As of March 1, 2013, the Legal Information Institute is no longer maintaining the information in the American Legal Ethics Library. It is no longer possible for us to maintain it at a level of completeness and accuracy given its staffing needs. It is very possible that we will revive it at a future time. At this point, it is in need of a complete technological renovation and reworking of the "correspondent firm" model which successfully sustained it for many years.

Many people have contributed time and effort to the project over the years, and we would like to thank them. In particular, Roger Cramton and Peter Martin not only conceived ALEL but gave much of their own labor to it. We are also grateful to Brad Wendel for his editorial contributions, to Brian Toohey and all at Jones Day for their efforts, and to all of our correspondents and contributors. Thank you.

We regret any inconvenience.

Some portions of the collection may already be severely out of date, so please be cautious in your use of this material.


Alabama Legal Ethics

1.7 Rule 1.7 Conflict of Interest: General Rule

1.7:100 Comparative Analysis of Alabama Rule

  • Primary Alabama References: AL Rule 1.7
  • Background References: ABA Model Rule 1.7, Other Jurisdictions
  • Commentary:
  • Alabama Commentary:

1.7:101   Model Rule Comparison

There are no substantial differences between MRPC 1.7 and ARPC 1.7.

1.7:102   Model Code Comparison

Inapplicable.

1.7:200 Conflicts of Interest in General

  • Primary Alabama References: AL Rule 1.7
  • Background References: ABA Model Rule 1.7, Other Jurisdictions
  • Commentary: ABA/BNA § 55:101, ALI-LGL §§ 121-124, Wolfram §§ 7.1-7.6
  • Alabama Commentary:

1.7:210   Basic Prohibition of Conflict of Interest

ARPC 1.7 is the same as MRPC 1.7 and the rules of most jurisdictions which require that a lawyer not represent a client when there exists a conflict or potential conflict of interest in the absence of informed consent. Alabama is generally more liberal in permitting consent than many states, particularly taking into account the impact of rural and sparsely populated areas on the availability of legal services, as well as the limited number of lawyers whose practices concentrate in particular areas such as, for example, sophisticated financial matters or bankruptcy matters. A lawyer, however, must be wary of circumstances which would make the necessary disclosure in order to receive a client's consent impossible under ARPC 1.7. If a disinterested lawyer would conclude that the client should not agree to the representation under the circumstances, the lawyer involved cannot properly ask for such agreement or provide representation on the basis of the client's consent. If the conflict arises after representation has begun, the lawyer should withdraw from further representation of the client as to the conflicted matter.
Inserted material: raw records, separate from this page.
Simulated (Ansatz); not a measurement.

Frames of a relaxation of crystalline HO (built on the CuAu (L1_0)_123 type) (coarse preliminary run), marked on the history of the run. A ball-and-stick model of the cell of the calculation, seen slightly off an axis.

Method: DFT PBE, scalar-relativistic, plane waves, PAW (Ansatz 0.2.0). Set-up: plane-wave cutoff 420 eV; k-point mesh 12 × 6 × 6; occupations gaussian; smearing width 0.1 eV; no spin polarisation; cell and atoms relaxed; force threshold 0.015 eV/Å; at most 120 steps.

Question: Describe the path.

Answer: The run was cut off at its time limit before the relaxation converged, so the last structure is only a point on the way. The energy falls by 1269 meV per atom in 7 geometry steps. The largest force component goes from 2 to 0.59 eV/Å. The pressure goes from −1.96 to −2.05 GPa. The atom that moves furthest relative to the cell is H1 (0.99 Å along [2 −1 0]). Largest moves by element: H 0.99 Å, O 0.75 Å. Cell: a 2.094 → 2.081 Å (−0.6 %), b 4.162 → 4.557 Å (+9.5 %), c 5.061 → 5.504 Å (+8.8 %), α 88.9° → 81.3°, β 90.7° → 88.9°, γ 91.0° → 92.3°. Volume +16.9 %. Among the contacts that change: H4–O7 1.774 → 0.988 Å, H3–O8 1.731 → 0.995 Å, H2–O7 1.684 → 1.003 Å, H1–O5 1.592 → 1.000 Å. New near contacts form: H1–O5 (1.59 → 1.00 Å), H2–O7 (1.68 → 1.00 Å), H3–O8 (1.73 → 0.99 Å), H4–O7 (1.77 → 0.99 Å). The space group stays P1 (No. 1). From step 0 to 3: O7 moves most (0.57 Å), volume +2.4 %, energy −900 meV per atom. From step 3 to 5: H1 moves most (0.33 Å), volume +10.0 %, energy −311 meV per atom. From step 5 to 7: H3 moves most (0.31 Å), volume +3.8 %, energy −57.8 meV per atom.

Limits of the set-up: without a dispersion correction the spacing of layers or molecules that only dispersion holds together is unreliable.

In Brooks v. State, 686 So.2d 1285 (Ala. Crim. App. 1996), the Court held that a lawyer may not represent a defendant when the same lawyer "had previously represented the confidential informant who was instrumental in the defendant's arrest." More specifically, the lawyer had represented the informant in the case that led to the defendant's arrest. The Court reasoned that "loyalty to a client is . . . impaired when a lawyer cannot consider, recommend or carry out an appropriate course of action for the client because of the lawyer's other responsibilities or interests." In Ex Parte Tegner, 675 So.2d 514 (Ala. Crim. App. 1995), the Court held that a lawyer should be disqualified from representing a defendant charged with murder after the lawyer had previously represented the sole witness to the murder on an unrelated DUI charge. The Court found that the lawyer should be disqualified "because he had a conflict of interest in that he could have obtained confidential information from the witness when he represented him on a DUI charge." Defendant's attorney who previously served as a municipal judge, and in the role, signed a warrant permitting a search of the defendant's property was also disqualified based on conflict of interest. Browning v. State, 607 So.2d 339 (Ala. Crim. App. 1992).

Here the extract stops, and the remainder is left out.